BookmarkSubscribeRSS Feed
🔒 This topic is solved and locked. Need further help from the community? Please sign in and ask a new question.
pvareschi
Quartz | Level 8

Re: Predictive Modeling Using Logistic Regression

Apologies if this may not be directly related to the topics covered in the course text (page 1.19).

After splitting the data and identifying the best model based on the performance on the validation dataset, would it make sense to merge together the training and validation datasets and re-fit the chosen model on the full set of observations to obtain more accurate estimates of its parameters?

Is this approach used in practice? If so, I can see how that would work for a regression or neural network model, however, what about decision trees? Even if the inputs to be used were constrained to those found by the initial fitting, the splitting points may actually change: would that be ok?

1 ACCEPTED SOLUTION

Accepted Solutions
sasmlp
SAS Employee

I do not recommend combining the training and validation data sets to obtain more precise estimates of the parameter estimates. The main purpose of data splitting is to see how well the model generalizes to new data. Comparing the accuracy of the model on the training and validation data sets will address that question. If you have a small sample size where data splitting is not feasible, you can try bootstrapping or K-fold cross-validation. 

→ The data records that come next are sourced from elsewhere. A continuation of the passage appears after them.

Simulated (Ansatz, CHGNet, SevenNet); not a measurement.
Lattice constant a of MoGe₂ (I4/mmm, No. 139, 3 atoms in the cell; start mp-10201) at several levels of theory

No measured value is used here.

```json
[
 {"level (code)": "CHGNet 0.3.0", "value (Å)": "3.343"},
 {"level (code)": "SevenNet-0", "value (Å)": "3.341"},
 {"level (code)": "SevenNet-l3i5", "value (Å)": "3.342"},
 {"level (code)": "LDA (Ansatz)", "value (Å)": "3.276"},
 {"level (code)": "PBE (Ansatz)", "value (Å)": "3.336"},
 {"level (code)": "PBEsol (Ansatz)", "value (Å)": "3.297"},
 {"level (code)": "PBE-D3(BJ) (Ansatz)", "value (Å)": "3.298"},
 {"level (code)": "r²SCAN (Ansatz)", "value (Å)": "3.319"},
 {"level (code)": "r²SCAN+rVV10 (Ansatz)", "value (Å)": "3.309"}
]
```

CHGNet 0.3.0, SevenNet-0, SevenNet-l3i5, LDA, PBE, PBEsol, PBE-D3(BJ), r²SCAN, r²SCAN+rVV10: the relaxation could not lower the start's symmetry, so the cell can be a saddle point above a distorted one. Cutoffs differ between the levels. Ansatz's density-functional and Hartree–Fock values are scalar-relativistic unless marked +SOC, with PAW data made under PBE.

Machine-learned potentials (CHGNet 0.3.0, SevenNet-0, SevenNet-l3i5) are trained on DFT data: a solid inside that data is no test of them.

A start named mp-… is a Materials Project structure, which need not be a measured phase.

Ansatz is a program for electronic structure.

View solution in original post

3 REPLIES 3
PaigeMiller
Diamond | Level 26

would it make sense to merge together the training and validation datasets and re-fit the chosen model on the full set of observations to obtain more accurate estimates of its parameters

 

Doing this would result in more precise (not more accurate) estimates, because of the larger sample size. But you lose your protection against over-fitting, which is what splitting the data provides.

--
Paige Miller
sasmlp
SAS Employee

I do not recommend combining the training and validation data sets to obtain more precise estimates of the parameter estimates. The main purpose of data splitting is to see how well the model generalizes to new data. Comparing the accuracy of the model on the training and validation data sets will address that question. If you have a small sample size where data splitting is not feasible, you can try bootstrapping or K-fold cross-validation. 

gcjfernandez
SAS Employee

In predictive modeling the selected model and its parameters are always data specific. Therefore, I would recommend using a most recent "TEST" data and compare the models selected by the validation partition and  pooled data and select the champion model.